Jo: I guess in the past I travelled around Europe and the UK a lot, climbing with Cubby who was in the British team then. We climbed a lot and often I’d do my own routes then work or top-rope his 7b-7c+’s. Climbing a lot meant I was pretty fit. Over the winter months we also bouldered a lot in Northumberland or on a wooden wall we had in Kinlochleven. During the winter I’d train a bit on the local Fort William wall which gave me good finger strength – I’d do hard circuits with a friend which again kept us fit. I’ve never been that strong though but climbing with Cubby taught me very good technique and how important good footwork is. Although I lacked power, I made up for in it technique unless the rock was very steep – then I was useless. I’d say though, my relaxed attitude to climbing meant I enjoyed it and never felt pressure to be good or achieve too much. I think when people put too much pressure on themselves it can backfire.
OCC: Not many females are doing grade VI's on mixed but you seem to take them in your stride. I remember you once told me you preferred mixed to ice. Why do you think you've beenable to do this with such apparent ease? Is it just lots of experience, crossover from your rock ability, or something else?

Jo: I don’t actually climb that hard in winter and have only ever done a few VI’s, though followed harder climbs with friends. I haven’t tried too may difficult climbs as I feel I don’t have that much experience and might find myself out of my depth one day. Technically however, I found mixed climbing quite natural probably because I was fit and the movement felt very similar to rock climbing. I was a bold rock climber when I was younger and so felt happy with long run-outs. I also rather perversely like bad weather and being cold and miserable – it makes me feel alive! I haven’t climbed much pure ice and so it intimidates me more. Winter is an area I would like to do more and push myself. Over the last few years I’ve done very little and feel almost like a novice again – maybe this season will be the one I push myself?

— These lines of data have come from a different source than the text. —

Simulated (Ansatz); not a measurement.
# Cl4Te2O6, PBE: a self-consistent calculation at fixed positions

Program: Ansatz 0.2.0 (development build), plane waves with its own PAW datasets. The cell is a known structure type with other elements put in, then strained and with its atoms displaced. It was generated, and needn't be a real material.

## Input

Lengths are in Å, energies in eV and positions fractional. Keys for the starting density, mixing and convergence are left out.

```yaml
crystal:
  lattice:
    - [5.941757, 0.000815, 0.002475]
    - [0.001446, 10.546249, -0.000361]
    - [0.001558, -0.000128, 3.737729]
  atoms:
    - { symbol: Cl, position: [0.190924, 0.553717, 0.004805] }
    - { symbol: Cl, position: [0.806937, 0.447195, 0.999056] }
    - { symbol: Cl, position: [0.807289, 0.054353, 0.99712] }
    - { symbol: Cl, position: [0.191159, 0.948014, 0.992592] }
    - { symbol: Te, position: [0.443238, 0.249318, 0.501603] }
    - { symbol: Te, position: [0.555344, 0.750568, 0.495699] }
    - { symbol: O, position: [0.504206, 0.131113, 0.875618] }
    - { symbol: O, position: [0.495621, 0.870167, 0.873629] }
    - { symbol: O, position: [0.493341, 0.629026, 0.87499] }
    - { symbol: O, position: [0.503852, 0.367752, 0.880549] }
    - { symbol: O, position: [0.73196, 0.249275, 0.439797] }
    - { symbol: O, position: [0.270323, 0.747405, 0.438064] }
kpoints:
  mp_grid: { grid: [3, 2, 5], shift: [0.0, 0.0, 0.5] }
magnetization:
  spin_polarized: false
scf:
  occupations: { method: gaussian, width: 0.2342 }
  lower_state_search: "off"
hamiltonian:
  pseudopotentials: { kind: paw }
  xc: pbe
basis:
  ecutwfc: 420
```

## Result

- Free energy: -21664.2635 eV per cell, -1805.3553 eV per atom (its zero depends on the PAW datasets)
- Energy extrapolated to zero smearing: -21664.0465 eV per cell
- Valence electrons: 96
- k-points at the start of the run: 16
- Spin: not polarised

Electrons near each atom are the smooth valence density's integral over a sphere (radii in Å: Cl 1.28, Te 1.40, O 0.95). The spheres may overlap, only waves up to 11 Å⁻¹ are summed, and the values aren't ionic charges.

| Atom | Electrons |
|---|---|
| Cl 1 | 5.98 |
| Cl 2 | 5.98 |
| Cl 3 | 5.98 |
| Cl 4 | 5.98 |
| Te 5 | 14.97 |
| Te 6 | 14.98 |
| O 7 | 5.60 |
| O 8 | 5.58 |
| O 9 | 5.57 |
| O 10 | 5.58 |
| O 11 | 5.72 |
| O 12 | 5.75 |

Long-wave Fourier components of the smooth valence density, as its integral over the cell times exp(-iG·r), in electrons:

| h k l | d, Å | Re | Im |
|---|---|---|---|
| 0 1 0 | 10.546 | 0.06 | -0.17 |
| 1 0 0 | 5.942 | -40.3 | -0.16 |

OCC: How would you describe your climbing style? If you could change it overnight, how would you like to climb better?

Jo: My climbing style is very precise and controlled – quite static with good technique. If I could change it overnight I’d keep the good technique but throw away the staticness! I’m not very dynamic, not very powerful and pretty poor on roofs. I’d like to be more powerful, more feisty and climb at my total limit above gear or bolts. A bit more self belief that I’m capable would help now as I have a thing that I’m getting old (37) and my body can’t do what it used to – which I’m sure is just in my mind!

OCC: You've spent a lot of time climbing with other good climbers. Do you think this helped you? If so, in what ways?

Jo: Yes, it’s helped a lot I guess. In my mid twenties I was climbing amongst the world’s best climbers and so watched them a lot. Like I said earlier, I’m sure just by watching these climbers and Cubby it helped me achieve good technical ability. From then I also learnt the importance of warming up well and pacing yourself. I noticed a lot of my friends didn’t warm up well, blasted themselves too early in the day and then wondered why they got worse as the day went on and I got better. I understood what I’d need to do to train to achieve great results by watching these ‘top’ climbers but also realized it was a road I didn’t want to follow. I’m not an obsessive person and like a variety of activities. By being around these people I realized I’d never have the dedication it required to be a ‘top’ climber (or any top sport person) so pretty early on I decided not to take my climbing to that level.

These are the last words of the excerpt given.